That brings this to the first of the two limitations of DD Freedish.
The first is that its reach and power are limited “to the Hindi heartland and a little bit of Maharashtra,” says Anuj Gandhi, founder, Plug and Play Entertainment, and a former television executive. He points out that DD Freedish is very strong in Uttar Pradesh, Rajasthan, Chhattisgarh, Bihar and Jharkhand. Note that these are states with low cable and DTH penetration unlike the south and Maharashtra. That brings up the question: Is DD Freedish the poor man’s TV that works in states with low per capita incomes and poor infrastructure? Broadcasters and analysts disagree. “It is a chicken and egg situation. There is no content (in non-Hindi languages) therefore there are no viewers. And there are no viewers in those languages therefore there is no content,” said Gada. There is some thought being applied to getting more languages on board, say insiders. Soon, there could be more Bengali and Assamese channels to start with.

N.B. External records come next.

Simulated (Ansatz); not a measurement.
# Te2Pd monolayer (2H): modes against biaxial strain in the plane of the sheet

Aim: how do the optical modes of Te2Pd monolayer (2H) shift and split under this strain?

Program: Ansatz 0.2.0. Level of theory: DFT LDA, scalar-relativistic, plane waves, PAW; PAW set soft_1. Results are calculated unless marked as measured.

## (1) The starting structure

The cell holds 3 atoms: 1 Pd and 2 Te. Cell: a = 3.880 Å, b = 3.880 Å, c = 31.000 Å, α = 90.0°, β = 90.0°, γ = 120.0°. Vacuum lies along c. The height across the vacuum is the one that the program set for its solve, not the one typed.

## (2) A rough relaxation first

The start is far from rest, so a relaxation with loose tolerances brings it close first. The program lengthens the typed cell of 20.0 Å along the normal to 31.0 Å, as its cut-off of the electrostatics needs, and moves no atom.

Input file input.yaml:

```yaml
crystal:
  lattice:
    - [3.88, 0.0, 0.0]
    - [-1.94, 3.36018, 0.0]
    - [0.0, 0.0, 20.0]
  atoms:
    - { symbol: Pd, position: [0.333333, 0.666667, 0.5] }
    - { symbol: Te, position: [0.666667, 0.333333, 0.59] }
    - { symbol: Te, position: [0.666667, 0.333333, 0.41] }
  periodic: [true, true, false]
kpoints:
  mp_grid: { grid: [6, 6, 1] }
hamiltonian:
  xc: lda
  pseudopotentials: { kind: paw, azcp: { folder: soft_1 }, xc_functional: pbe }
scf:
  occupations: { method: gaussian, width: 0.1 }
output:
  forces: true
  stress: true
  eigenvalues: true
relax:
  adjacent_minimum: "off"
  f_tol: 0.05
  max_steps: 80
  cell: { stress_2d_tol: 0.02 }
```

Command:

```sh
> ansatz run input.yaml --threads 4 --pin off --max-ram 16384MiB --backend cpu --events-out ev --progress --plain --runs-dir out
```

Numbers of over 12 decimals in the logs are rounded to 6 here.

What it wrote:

The second is its complete lack of addressability. Would DD Freedish not gain from knowing exactly how many and what kind of homes it reaches and from pricing its auctions more accurately based on this? Vempati pointed out that DD Freedish is played in border areas and other places where Indian television and radio wouldn’t normally go. “Why encrypt this soft power?” he asks.
But not encrypting and having an annual auction for slots means that there is no stability. Dangal might be on DD Freedish one year and not the next. Unlike other DTH operators such as Tata Play or Airtel Digital TV, “most advertisers don’t have a handle on what shifts can happen because the channels change every year. So we cannot do a fixed plan,” said Shrikant Shenoy, associate vice president at media buying agency Lodestar UM.
To get around the problem the agency checks the channel list every quarter to figure out the free channels' clients, such as ITC or J&J, that need small-town reach, could be advertising on.
That however hasn’t stopped growth for now. Media Partners Asia estimates that DD Freedish will reach 67 million homes in the next five years even as pay TV continues to drop.